The History of Hut Eight


The book was never captured, but the indicators were broken and a skeleton code book constructed by Ross of Naval Section in 1941. The reconstruction of the book was simplified by the acknowledgement from Control of every Rossary that was sent, the acknowledgement giving the sense of the Rossary.

b) Short E-Bars (U-Bootskurzsignale).

The U-Bootskurzsignalheft (1940) was a 10 page phrase book specially designed for U-Boats. Phrases had 3 letter equivalents, a+c = g (mod 26). Example:

TTT Will be at Port of Arrival in 36 hours.
TUV   "    "   "     "    "       "      "  30     "

Message settings were obtained from indicator tables of which 3 varieties are known:

BREMEN - in use until 12.5.41. Two tables of 26 settings for odd and even months as for Rossaries. The indicator letter appeared in the preamble of the signal.

DRESDEN   in use 12.5.41 -- 5.10.41.
AUGSBURG in use 5.10.41 -- 1.1.42.

Dresden and Augsburg each consisted of two tables (for odd and even months) of 132 settings, there being an unique setting depending on day of month and time of origin. No indicator was transmitted.

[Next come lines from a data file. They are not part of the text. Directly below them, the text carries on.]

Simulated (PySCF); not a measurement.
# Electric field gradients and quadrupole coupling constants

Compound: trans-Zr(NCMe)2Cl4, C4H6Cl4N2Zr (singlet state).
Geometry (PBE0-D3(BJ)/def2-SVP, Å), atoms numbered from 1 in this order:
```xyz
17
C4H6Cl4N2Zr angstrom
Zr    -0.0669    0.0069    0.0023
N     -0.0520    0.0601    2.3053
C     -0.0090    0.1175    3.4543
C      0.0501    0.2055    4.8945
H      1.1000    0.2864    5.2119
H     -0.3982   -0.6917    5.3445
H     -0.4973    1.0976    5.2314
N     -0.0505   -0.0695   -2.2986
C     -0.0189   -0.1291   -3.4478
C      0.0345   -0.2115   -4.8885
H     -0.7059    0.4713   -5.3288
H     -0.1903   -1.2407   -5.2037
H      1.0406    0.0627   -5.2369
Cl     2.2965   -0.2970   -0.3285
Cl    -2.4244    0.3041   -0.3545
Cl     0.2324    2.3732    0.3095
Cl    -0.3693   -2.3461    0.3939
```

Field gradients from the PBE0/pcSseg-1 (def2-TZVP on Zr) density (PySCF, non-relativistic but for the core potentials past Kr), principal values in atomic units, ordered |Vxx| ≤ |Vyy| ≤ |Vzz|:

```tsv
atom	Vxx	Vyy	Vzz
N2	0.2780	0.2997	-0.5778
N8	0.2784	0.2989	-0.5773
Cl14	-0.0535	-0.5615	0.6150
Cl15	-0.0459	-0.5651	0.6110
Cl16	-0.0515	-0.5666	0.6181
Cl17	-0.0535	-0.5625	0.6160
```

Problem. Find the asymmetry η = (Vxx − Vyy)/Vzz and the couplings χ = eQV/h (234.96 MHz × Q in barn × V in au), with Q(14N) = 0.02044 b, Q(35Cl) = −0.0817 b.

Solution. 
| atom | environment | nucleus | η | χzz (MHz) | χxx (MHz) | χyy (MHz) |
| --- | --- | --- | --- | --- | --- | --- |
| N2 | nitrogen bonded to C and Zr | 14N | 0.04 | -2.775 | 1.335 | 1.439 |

When Dresden and Augsburg were in force a cypher signal consisted of

E'E' (AlfaAlfa).
Time of Origin.
One cyphered group (rarely two).
Cyphered signature.

The phrase book -- with Bremen and Dresden -- was captured in 1941. Augsburg was partially reconstructed from cribs obtained from Control's acknowledgements.

c). B-Bars (Standortmeldung als U Bootskurzsignal) up to January 1942.

The Short E' phrase book contained no code groups equivalent to Naval Grid Squares, but gave instructions as to how these should be sent in a short message using the same indicator tables. The prefix B'B' replaced E'E' and the first 3 letters of the decode gave not a 3 letter book group but the grid position to 2 figures - omitting the first letter and with figures off the top row of the key board.